And the answer is log n. How cool is that? We're now doing more work, in operations on each of the log n steps. So O of n log n overall. But we'll finish in log n steps instead of n steps, and I find this pretty amazing. What a beautiful algorithm.
So now, let's write the code. You've gotta put up with my coding handwriting here. What we're going to do is initialize k to our global thread index. We're going to initialize chum to our next pointer, and then, we're going to loop. We're going to run this routine until we run into the end. And the question is, what do we do at each stage? What do we set the new chum of k to?

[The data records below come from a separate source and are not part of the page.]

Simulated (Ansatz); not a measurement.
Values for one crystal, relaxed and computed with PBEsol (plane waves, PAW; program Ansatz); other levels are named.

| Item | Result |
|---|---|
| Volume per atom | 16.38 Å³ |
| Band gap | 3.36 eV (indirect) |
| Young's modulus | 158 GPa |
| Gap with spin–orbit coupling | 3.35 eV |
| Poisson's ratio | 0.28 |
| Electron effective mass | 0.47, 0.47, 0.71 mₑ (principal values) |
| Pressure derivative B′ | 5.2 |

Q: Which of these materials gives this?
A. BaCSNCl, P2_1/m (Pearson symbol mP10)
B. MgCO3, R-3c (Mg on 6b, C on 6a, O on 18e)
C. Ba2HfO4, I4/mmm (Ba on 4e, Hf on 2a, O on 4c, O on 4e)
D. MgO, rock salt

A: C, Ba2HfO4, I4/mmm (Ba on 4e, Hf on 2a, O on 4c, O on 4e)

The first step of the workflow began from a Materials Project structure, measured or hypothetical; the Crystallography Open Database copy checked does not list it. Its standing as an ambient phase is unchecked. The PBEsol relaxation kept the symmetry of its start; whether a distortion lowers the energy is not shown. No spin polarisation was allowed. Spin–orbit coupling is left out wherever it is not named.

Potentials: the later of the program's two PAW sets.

And the answer is, you set it to the chum of chum of K.
So let's try a slightly harder algorithm called list ranking. In list ranking, each node has the index of its successor in the list. And we know the first element in the output. What we want to be able to do is put the nodes in order. This has a number of uses, and in our lab, we've used it to decompress data that's been compressed with B sub 2. So let's take a look at an example. As an example we've got ten nodes here. We know that the output is going to begin with node zero, and the successor to node zero, so one farther in the chain is node five. The successor to node five is node two. The successor to node two is node seven and so on. So this is our input, this array of five, six, seven, eight, nine, two, three, four, zero, one. What's our output going to be? It's going to be the chain 0, 5, 2, 7, 4, 9, 1, 6, 3, 8. So here's our input and here's the output. Now, you can note that the array is actually circular, so it's necessary to actually designate the starting point. And in this case we're saying that node number 0 is the starting point. Of course, a serial processor could do this in n steps. The question is, how can we make it work with parallel hardware with a smaller number of steps?
We're going to sketch out a solution that uses a similar logarithmic structure to the previous problem. I'm going to write it in a different way though and I'm going to use a table here. So, recall, in the previous algorithm, we began with each node knowing its neighbor one hop away. In the first step, each node learned the node that was two hops away. Then, in the next step, four hops away and so on. So, we're going to try to use a similar approach here. And the algorithm's going to proceed in two phases. The first phase is filling in this table, so that every node knows the nodes that are 1, 2, 4, 8 hops away. And this if functionally equivalent to find the last element in the link list problem that we just saw, except that now we're treating a list of circulars so we wrap around. So, with each step of this phase, we're going to begin by knowing the node that's k hops away, for instance, k equals one. And then, we're going to compute per node, the node that is two k hops away. So, let's begin, every node is going to start by knowing the idea of a node that's exactly one hop away. .
So let's see how to compute the node that's two hops away. We simply look at our node that's one hop away and take it's node that's one hop away. And we'll continue as long as the number of hops away isn't greater than number of nodes. So let's do an example here. We know that the successor, the node that's one hop away from node 0 is node 5. So, if we want to compute the node that's two hops away from 0, we'll look to see that the successor to 0 is 5 and the successor to to 6 is node 3, so, we'll fill in a 3 here. The successor to node 2 is 7, the successor to node 7 is node 4, so we'll fill in a 4 here. And notice this is a perfectly data parallel operation. Each one of these vertices can do this computation completely in parallel.
Okay. So, the next step of the algorithm, is the compute the nodes that are 4 hops away and we're going to be able to do this in a similar way. Say, we are starting with node 0 and we want to note, the node that is 4 hops away from node from node 2 is node 4. We'll fill in a 4 here. To find the node that is 4 hops away from node 1, we know the node that's 2 hops away the node that's 2 hops away from it, is node 0 and so on. And then, we'll do the same for the last line here and find the nodes that are 8 hops away from each of these starting nodes. And we'll continue this progress as long as the number of hops away isn't greater than the number of nodes. In our example here, for instance, we have 10 nodes, so we will compute the nodes that are 1, 2, 4, and 8 hops away, but if we computed more, we would be going all the way around the list and beyond. How much work does it take to compute this entire table for n nodes proportional to n, n log n, n squared, or n cubed?
Well, let's take a look at the dimensions of this table. Every node participates in every step, so each step takes order of end work. And we're doubling the hop count on each step, thus there's log of n steps. So, it takes n log n work to construct the entire table. Note, this is more expensive than the serial algorithm which takes linear work, order of n work. However, the serial algorithm also takes n steps, whereas, we're finishing n log n steps here.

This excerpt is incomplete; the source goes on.